Winter is approaching. What, if anything, have you done to prepare for those months of cold, perhaps snowy, weather? After moving up north in 1973, I had a routine to prepare for my least-favorite time of the year. Make sure there was plenty of wood for the fireplace as we were certain to lose electricity at least once during the winter. Keep an emergency supply of food in case we could not get to the grocery because of heavy snow. However, I always knew that the road crew would eventually be out, clear the roads, and electricity would soon be restored.
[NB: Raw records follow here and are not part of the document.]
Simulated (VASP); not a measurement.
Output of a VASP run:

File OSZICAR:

The winter preparations we made seem like nothing compared to what our ancestors had to endure 200 years ago. No electricity or gas to warm the house or brighten the nights. No telephones or email to check on friends and relatives living across town or across the country. Instead, there was much work to be done in order to be ready for winter. During the summer gardens were planted and what wasn’t eaten fresh was "put up" to enjoy months later. Fruit was picked and dried to enjoy as a wintertime treat. Heavy clothing was mended and perhaps passed down from an older child to a younger one. As the temperatures fell, going barefoot was no longer an option so a pair of shoes had to be made. Firewood must be cut and stacked to last through the winter and feed for the animals must be stored for use later. This list could go on an on.
My wish for you during this season of thanksgiving is this: We have much to be thankful for in this year of 2007. Appreciate what we have and what our ancestors endured so that we might enjoy a more comfortable life. Please say a special prayer for the safety of our military men and women who are so far from home.